The Ultramagnetic MC’s, who arrived in the flood of crews from New York in the late-’80s that also included EPMD, Eric B. & Rakim and Public Enemy, made their early reputation on a number of classic 12-inch sides (“Ego Trippin’,” “Mentally Mad,” “Chorus Line”) which blended unvarnished beats with offbeat lyrical deliveries. Like the more heralded Rakim, Kool Keith (Thornton) has a flow that is innovative and spacey, abstract lyrics that became especially influential to the next generation of rhymers (maybe too influential: even before the Ultramagnetic MC’s got to Wild Pitch, an unrelated duo called the UMC’s released an album on the label).
The quartet’s Critical Beatdown is an amazing debut. Producer Ced Gee (Cedric Miller) pushes sampling technology to its early limits, providing sonics that are less bassy and more breakbeat heavy than most of their contemporaries. Kool Keith’s shifty rhyme patterns (or “patterrins,” as he calls them) drop in and around the third-line backbeats on “Ease Back” and “Give the Drummer Some.” Complex polyrhythms fill “Kool Keith Housing Things” and “Ego Trippin’.” Anyone listening too closely to “Feelin’ It,” in which Keith poetically turns his competitors into crawling roaches, shoeless ducks and exiled rabbits, is bound to get caught up in his whirlwind weirdness.
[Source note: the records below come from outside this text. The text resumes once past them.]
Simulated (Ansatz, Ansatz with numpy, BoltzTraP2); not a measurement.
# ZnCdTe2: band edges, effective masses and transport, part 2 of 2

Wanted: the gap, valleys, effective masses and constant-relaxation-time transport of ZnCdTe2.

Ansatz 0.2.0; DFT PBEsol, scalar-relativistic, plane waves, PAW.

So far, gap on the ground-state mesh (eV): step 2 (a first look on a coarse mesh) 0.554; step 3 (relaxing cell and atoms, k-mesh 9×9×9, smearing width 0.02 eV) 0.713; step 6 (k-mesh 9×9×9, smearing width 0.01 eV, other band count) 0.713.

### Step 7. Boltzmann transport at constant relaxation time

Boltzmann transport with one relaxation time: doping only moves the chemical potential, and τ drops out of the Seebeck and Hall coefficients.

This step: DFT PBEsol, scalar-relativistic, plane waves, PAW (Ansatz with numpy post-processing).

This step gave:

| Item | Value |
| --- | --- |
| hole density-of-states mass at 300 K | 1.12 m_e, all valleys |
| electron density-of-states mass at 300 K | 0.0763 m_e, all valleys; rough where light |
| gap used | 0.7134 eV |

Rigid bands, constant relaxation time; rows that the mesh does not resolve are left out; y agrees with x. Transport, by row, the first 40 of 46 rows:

Funk Your Head Up sharpens (and recycles) the mid-tempo groove and rhyme attack. “Hahaha! MCs are funny to me/And on Easter they’re like bunnies to me,” laughs Keith on “Message From the Boss.” Highlights include “MC Champion,” “Bust the Facts,” “Make It Happen” and “Poppa Large.” The sex fetishes (“Porno Star”) are less interesting. If hip-hop were only about clever lyrics and concrete breakbeats, the UMC’s might have been on top of the world. But next to the street socio-politics of Ice Cube, the gangsta dramatics of Dr. Dre and the shock gimmickry of Geto Boys, Ultramagnetics were beginning to sound nostalgic.
The group’s third album moves to a more studio-oriented sound and an ever-wider topical range. “We Are the Horsemen” finds Keith commanding his crew and followers to “Enter your spaceship!” While “One Two One Two” rocks a more traditional battle flow and “Raise It Up” and “Time to Catch a Body” are nods to the reality-rap school, “Saga of Dandy, the Devil and Day” pays tribute to baseball’s Negro League.
The Basement Tapes is a compilation of the group’s early sides, outtakes and demos; the uneven set of Ced Gee productions is badly packaged and mostly poorly recorded.